Why the fuck do they always fuck on couches in porn?
Don't ever text me while you're jacking off. EVER.
it's one of those mornings where you are proud of yourself just for waking up.
You're barking up the wrong lesbian.
8$ liquor pitchers. I'm gonna wear two or three pairs of underwear so when drunk me takes them off there'll still be a pair on.
the bartender cut u off when u asked him for his screename so u could IM him later
You were chewing up hot dogs and spitting them out
seriously, i am too high for the omelet station to be playing Being For The Benefit Of Mr Kite at 7am
The only bad thing about this relationship... my forearm strength is dwindling
On the way home she put on a necklace with her name on it and wrote my name in sharpie across my chest so that in the morning we could avoid the awkward Idk who the fuck you are conversation. Best. Girl. Ever.

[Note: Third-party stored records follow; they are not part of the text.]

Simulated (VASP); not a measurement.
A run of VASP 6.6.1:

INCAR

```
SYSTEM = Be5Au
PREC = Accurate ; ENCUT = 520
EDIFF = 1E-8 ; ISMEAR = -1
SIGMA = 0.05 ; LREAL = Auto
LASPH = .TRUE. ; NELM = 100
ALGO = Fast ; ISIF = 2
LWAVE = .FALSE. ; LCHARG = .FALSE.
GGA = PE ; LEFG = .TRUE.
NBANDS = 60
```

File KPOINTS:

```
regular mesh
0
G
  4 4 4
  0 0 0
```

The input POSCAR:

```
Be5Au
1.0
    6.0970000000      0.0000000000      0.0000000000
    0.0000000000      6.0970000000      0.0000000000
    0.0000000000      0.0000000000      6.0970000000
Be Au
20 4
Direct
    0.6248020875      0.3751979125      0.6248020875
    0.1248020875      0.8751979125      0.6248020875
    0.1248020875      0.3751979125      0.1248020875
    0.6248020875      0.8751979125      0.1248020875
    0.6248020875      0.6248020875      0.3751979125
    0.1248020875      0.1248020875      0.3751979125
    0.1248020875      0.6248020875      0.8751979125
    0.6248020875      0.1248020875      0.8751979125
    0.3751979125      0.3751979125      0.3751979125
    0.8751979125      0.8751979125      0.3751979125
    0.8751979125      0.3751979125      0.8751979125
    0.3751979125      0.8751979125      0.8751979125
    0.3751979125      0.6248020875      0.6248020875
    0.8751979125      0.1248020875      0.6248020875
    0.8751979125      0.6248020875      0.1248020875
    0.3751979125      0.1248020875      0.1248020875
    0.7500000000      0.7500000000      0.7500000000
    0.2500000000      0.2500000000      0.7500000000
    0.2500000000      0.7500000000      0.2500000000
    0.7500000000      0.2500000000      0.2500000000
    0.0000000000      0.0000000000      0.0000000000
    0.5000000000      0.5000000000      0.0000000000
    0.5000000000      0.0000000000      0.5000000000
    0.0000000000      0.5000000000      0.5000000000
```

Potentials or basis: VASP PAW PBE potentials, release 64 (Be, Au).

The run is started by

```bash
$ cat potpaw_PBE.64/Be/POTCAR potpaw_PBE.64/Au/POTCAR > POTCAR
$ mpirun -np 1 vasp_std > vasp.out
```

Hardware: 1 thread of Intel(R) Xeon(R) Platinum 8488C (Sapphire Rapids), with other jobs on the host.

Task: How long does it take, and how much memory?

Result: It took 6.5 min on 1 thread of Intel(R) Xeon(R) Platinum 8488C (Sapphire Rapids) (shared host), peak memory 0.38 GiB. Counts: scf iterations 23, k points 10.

you're trying to get a guy who's been in a coma for 2 weeks and who thought he was in '08 yesterday to drive you to the liquor store?
yeah, you wanna come?
I woke up to find his roommate face down on the couch with no pants on, with a sticky note that said "was lost but now am found"
Why did you make me get in the car with you and then not give me a ride? I woke up in a bar with a blanket on me.
Can you pick up from work today? There's a surprise for you on the bed and I haven't gone blind which is positive.
The shrooms have turned on carrie. Change of plans. We're getting stoned and finding bacon.